Boundary Scan Architecture

Boundary Scan Architecture

The JTAG(Joint Test Action Group)/boundary-scan interface and technology is found in most of today’s electronics. The technology was standardized in 1990. May more standards have been added since then by building upon and enhancing this original standard to improve the testing of JTAG/boundary-scan. The use of the JTAG/IEEE P1149.1 Standard Boundary Scan Architecture is proposed as the basis for designing testable, defect-tolerant, VLSI processors.

In this fast-paced world the number of chips being fabricated is huge. The demand is so great that these chips are not being able to be produced that fast. Design, development and testing of these devices offer many challenges. Debugging the chip is another task which is very important and can be simplified if the designer is able to verify the operation of sub systems like ALU(Arithmetic Logic Unit) and RAM independently, also be able to control the MCU( Microprogram Control Unit) and be able to access data in private registers. After the design is taken care of it goes into the manufacturing phase where the main focus is on yields and tests. Manufacturing VLSI devices using aggressive tech ruins the yields, a solution to this problem is by using a low cost defect tolerance techniques. The Boundary-Scan (B-S) Architecture is used for designing VLSI processors. The B-S architecture provides a Test Access Port (TAP) which is used to control and repair the MCU as well as to control and observe key control and data values. Built-in Self-Test and B-S are used to solve the other test problems. The TAP can also be used to provide a measure of defect-tolerance.

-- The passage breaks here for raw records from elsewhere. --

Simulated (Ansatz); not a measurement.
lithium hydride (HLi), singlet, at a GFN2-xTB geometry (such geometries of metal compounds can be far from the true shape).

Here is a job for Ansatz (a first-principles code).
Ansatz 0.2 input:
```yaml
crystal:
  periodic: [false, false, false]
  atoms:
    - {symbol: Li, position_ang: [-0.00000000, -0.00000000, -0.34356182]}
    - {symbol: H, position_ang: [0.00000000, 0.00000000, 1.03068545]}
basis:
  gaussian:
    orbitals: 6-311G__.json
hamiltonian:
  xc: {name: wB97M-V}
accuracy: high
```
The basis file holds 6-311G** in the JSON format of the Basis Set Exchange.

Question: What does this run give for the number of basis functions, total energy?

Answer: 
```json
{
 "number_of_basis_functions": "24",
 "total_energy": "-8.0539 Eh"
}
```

Fig 1: TAP(Test Access Port)

Boundary Scan Architecture

Fig 2

This architecture defines the logic that is to be included in each chip, which helps in testing the system. As mentioned earlier it has a Test Access Port (TAP) which consists of a four-signal interface, a controller, an instruction register, and two or more test data registers (Figure 1). One of these test data registers is the B-S register. This register is formed by serially linking latches (which are part of a B-S cell) that are placed at each device I/O so that the signals at the I/O can be controlled and observed. The TAP is such a useful port it not only controls the B-S and other testability logic but it can be designed so as to provide the ability to serially read and write any register within the device. Its powerful capability can be used for applications other than test. The authors of this paper proposed using this for controlling and repairing of the MCU.


A control unit whose binary control variable are stored in memory is called a microprogrammed control unit. The MCU being referred to out here is based on a non-RISC (Reduced Instruction Set Computer) proposed by Wikes in 1951. It consists of a Control Memory (CM), which is organized as a read only memory. The address is obtained from the op-code of the instruction to be executed and external conditions. The word read out, is the microinstruction and contains control information in a encoded format, that activates the functional units so that the instruction is executed. These microinstructions also contains part of the address for the next set of microinstruction that are to be executed.

Fig 3: Typical MCU

To control the MCU, it must be modified by adding shadow registers or other means.

Fig 4: Modified MCU

Converting the microprogram data register into a JTAG UTDR (User Test Data Register) allows complete control of the information in the data register. Using the JTAG protocol, a microinstruction can be monitored or can change its value. The addition of two UTDRs to the MCU, and some control logic make it possible to repair or modify any microinstruction within the control memory. Built-in Self-Test (BIST) can be used as the primary methodology for ensuring the testability of the Processor. Test complexity has increased with growing functionality. The test strategy proposed reduces this complexity by a divide and conquer approach as the basis for enhancing the controllability and observability of the processor, and then adopting specific self-test techniques to provide autonomous testing of each module. This test proposed is just a general one and can be modified for different architecture.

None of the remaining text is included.